It is not shown here, but there are several rotation methods available with factor analysis. These can be characterised as orthogonal, which do not allow the latent dimensions to be correlated, and oblique, which do allow correlation. Varimax is a popular method (especially in the social sciences) for orthogonal rotation in factor and principal components analysis, so in instances where you have multiple dimensions, they will remain uncorrelated. We have not included this here, as we have a single dimensional factor analysis, but good to know for future work you might do where there are two or more factors. If we had wanted to include a Varimax rotation, we could do so by adding rotate="varimax" after the nfactors command (separated by a comma, of course).
We can take the factor scores from this analysis — the latent quality of life estimated by our factor analysis — and save this back into our existing dataset using the code:
wvs.dat$life.quality <- as.numeric(fa.fit$scores)
This saves the factor scores as a new variable called life.quality. We can view a sample of these using the head function:
head(wvs.dat$life.quality, 10)
## [1] |
0.72256548 -0.74706729 |
NA 0.26937731 |
1.28122093 |
0.12100610 |
## [7] |
NA 0.08338665 |
NA -1.25791923 |
|
|
The output from your model should look like this:
## Factor Analysis using method = minres
## Call: fa(r = wvs.dat[, c("happiness", "health", "finances", "satisfaction",
## "freedom")], nfactors = 1)
## Standardized loadings (pattern matrix) based upon correlation matrix
## MR1 h2 u2 com
## happiness 0.64 0.41 0.59 1
## health 0.52 0.28 0.72 1
## finances 0.63 0.39 0.61 1
## satisfaction 0.93 0.86 0.14 1
## freedom 0.71 0.50 0.50 1
##
## MR1
## SS loadings 2.43
## Proportion Var 0.49
##
## Mean item complexity = 1
## Test of the hypothesis that 1 factor is sufficient.
##
## df null model = 10 with the objective function = 1.73 with Chi Square = 3136.16
## df of the model are 5 and the objective function was 0.02
##
## The root mean square of the residuals (RMSR) is 0.02
## The df corrected root mean square of the residuals is 0.04
##
## The harmonic n.obs is 1788 with the empirical chi square 22.35 with prob < 0.00045
## The total n.obs was 1813 with Likelihood Chi Square = 33.28 with prob < 3.3e-06
##
## Tucker Lewis Index of factoring reliability = 0.982
## RMSEA index = 0.056 and the 90 % confidence intervals are 0.039 0.075
## BIC = -4.23
## Fit based upon off diagonal values = 1
## Measures of factor score adequacy
## MR1
## Correlation of (regression) scores with factors 0.95
## Multiple R square of scores with factors 0.90
## Minimum correlation of possible factor scores 0.79
There is a lot here, and we do not expect you to understand it all straight away. For this exercise, we will focus on the first table.
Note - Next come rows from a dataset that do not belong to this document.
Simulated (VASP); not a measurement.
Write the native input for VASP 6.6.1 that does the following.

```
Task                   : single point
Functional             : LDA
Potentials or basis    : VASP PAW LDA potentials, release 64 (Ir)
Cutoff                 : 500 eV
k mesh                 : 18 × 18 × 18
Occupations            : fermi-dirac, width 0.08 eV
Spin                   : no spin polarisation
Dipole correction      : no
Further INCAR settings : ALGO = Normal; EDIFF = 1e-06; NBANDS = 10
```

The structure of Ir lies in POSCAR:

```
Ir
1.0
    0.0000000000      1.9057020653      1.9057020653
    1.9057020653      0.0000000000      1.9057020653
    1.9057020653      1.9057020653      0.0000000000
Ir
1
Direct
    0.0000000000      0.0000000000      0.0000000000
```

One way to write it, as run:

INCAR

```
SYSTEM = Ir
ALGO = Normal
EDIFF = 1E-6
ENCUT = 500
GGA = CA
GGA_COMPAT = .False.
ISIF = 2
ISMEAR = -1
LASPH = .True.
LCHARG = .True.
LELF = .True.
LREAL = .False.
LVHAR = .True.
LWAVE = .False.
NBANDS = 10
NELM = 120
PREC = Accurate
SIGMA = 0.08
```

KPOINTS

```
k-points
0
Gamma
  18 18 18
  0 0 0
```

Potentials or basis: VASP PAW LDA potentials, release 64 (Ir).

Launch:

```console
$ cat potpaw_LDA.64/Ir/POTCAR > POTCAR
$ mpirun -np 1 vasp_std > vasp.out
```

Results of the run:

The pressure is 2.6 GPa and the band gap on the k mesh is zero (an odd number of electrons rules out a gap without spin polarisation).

The first column of the top table in our output, labelled MR1, shows how each item loads onto the latent trait for quality of life. ‘MR’ here stands for minimum residual, and its name reflects the fitting method (if we had used a different method we would get a different column name; ML for maximum likelihood, for instance). A positive loading means that a higher response on this variable indicates a higher score on the combined measure of life quality created by this analysis. A negative loading (if there was one) would suggest that a higher response predicts lower quality of life.
It is only this simple to interpret the finding because we recoded our variables. If we had not, we would need to remember the way each variable was coded to infer the meaning of these results. You can see what I mean by replacing happiness and health with the original variables and re-running the factor analysis.
Once you have done this, return to the original model. There are three other columns. The second column, h2, represents the communalities of the variables. These communalities are the total amount of common variance between the variable and the factor(s). Higher communalities are better. If communalities for a particular variable are low, then that variable may struggle to load significantly on any factor.
The communalities for the th variable are computed by taking the sum of the squared loadings for that variable. To compute the communality for happiness, for instance, we square the factor loading for this variable (if there was more than one dimension, we would square the loading for each then sum the results). This gives us 0.41. You can think of these values as the equivalent of multiple RΛ2 values from regression models, predicting the variables of interest for your factors. The communality for a given variable can be interpreted as the proportion of variation in that variable explained by the factor(s). If we perform multiple regression of happiness against the factor score, we obtain an RΛ2 of 0.41, indicating that about 41 per cent of the variation in happiness (as measured by this variable) is explained by the factor score.
One assessment of how well this model is doing can be obtained from the communalities. What you want to see is values that are close to one. This would indicate that the model explains most of the variation for those variables. In this case, the model does better for some variables than it does for others. Our results suggest the factor analysis does the best job of explaining variation in satisfaction. This makes sense, as we’re trying to measure quality of life, and self-reported life satisfaction is likely the closest variable to this in the model.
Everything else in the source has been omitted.